The Atlanta Journal-Constitution
Why an expensive nuclear arms race looms
After the recent death of the treaty covering intermediate-range missiles, a new arms race appears to be taking shape, drawing in more players, more money and more weapons at a time of increased global instability and anxiety about nuclear proliferation.
Fresh concerns about an arms race
The arms control architecture of the Cold War, involving tens of thousands of nuclear weapons, was laboriously designed over years of hardfought negotiations between two superpowers — the United States and the Soviet Union. The elaborate treaties helped keep the world from nuclear annihilation.
Today, those treaties are being abandoned by the United States and Russia just as new strategic competitors not covered by the Cold War accords — like China, North Korea and Iran — are asserting themselves as regional powers and challenging U.S. hegemony.
The dismantling of “arms control,” a Cold War mantra, is now heightening the risks of a new era when nuclear powers like India and Pakistan are clashing over Kashmir, and when nuclear Israel feels threatened by Iran, North Korea is testing new missiles, and other countries like Saudi Arabia are thought to have access to nuclear weapons or be capable of building them.

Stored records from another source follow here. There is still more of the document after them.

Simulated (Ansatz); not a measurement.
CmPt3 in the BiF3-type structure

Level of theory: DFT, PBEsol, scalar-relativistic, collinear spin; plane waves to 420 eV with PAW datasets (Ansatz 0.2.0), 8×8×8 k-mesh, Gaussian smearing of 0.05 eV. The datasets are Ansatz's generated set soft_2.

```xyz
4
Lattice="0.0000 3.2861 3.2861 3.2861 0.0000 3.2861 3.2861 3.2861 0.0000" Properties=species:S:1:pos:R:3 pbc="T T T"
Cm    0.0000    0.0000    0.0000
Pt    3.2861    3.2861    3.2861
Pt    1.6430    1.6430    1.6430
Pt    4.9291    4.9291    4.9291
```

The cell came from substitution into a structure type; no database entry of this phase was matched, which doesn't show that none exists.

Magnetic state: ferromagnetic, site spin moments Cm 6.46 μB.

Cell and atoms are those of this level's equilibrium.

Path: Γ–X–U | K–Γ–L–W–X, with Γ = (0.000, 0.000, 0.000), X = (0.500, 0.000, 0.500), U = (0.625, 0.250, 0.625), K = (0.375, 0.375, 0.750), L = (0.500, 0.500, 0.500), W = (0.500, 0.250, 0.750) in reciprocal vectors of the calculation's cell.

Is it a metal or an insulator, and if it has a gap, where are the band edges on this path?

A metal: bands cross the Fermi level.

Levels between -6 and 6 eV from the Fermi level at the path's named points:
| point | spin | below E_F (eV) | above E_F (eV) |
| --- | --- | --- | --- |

The consequence, experts say, is likely to be a more dangerous and unstable environment, even in the near term, that could precipitate unwanted conflicts and demand vast new military spending among the world’s biggest powers, including the United States.
“If there’s not nuclear disarmament, there will be proliferation,” said Joseph Cirincione, a nuclear analyst and president of the Ploughshares Fund, a global security foundation. “If big powers race to build up their arsenals, smaller powers will follow.”
Where does China stand?
For Washington, China is seen as a rising strategic rival and competitor. And the United States is moving to increase its military presence and missile deployments in Asia, as a deterrent against a more aggressive Beijing, which has vastly expanded and modernized its stock of medium-range missiles that can hit U.S. ships, as well as Taiwan.
At the same time, President Donald Trump’s national security adviser, John R. Bolton, has talked about letting the last strategic-arms control treaty, New START, die in February 2021, without extending it another five years, as foreseen in the accord, which was signed under President Barack Obama.
With no limits on nuclear weapons, and no system of on-site verification or information exchange, a very expensive new arms race seems almost inevitable with Moscow — and would probably accelerate another with Beijing.
Free of the Intermediate-range Nuclear Forces Treaty, the Trump administration is testing, and wants to deploy, a new generation of land-based intermediate-range missiles in Asia. As it does, Trump’s stated desire to pull China into three-way arms talks seems further away than ever.
Why is the outlook so grim?
Richard Burt helped negotiate the INF treaty and directed the negotiations that led to a more sweeping Strategic Arms Reduction Treaty, known as START I, under President George Bush. Without New START, he said, “there will no longer be any on-site inspections or transparency, so you’re back to assuming the worst of what your adversary is doing.’’
‘‘In the 1970s and ’80s, even decision-makers will say the U.S. and Soviet buildup was insane — both sides overbuilt without predictability, and that’s where we’re headed,” Burt said.
Add China to the mix, Burt said, and “we could be spending huge amounts of money soon.’’
“We’re talking of modernizing the whole U.S. triad, with new ICBMs, subs and bombers,” he said. “That will be in excess of a trillion dollars and doesn’t include medium-range or hypersonic missiles.”
U.S.-Russia situation
Even after decades of reducing arsenals, the United States and Russia still possess more than 90% of the world’s nuclear weapons — more than 8,000 warheads, enough to destroy the world several times over. New START limited the number of deployed nuclear warheads on each side to around 1,550, a cut of about two-thirds from START I.
But when President Vladimir Putin of Russia spoke to Trump about renewing New START in their first telephone conversation in February 2017, Trump attacked the treaty, claiming it favored Russia and was “one of several bad deals negotiated by the Obama administration.”
In June, Bolton — who has made no secret of his view that international pacts are unenforceable and constrain the United States — said New START was unlikely to be extended, in part because it does not cover tactical nuclear weapons.
What’s next?
Defense Secretary Mark Esper has said with the INF treaty now dead, he would like to begin deploying U.S. landbased intermediate-range missiles in Asia “sooner rather than later,” even “within months.”
China responded immediately, warning any such deployment would “clearly be extremely offensive in nature.” Fu Cong, China’s top arms-control official, said Beijing “would take countermeasures” and emphasized China had “no interest” in Trump’s call for three-way arms control talks.
Thomas Countryman, former assistant secretary of state for international security and nonproliferation, said China, with a small nuclear arsenal of about 300 warheads and a different strategic theory, had little incentive to join such talks.
Whereas arms control treaties between Washington and Moscow depended on inspections and transparency, “China sees those as eroding the few advantages they have,” Countryman said.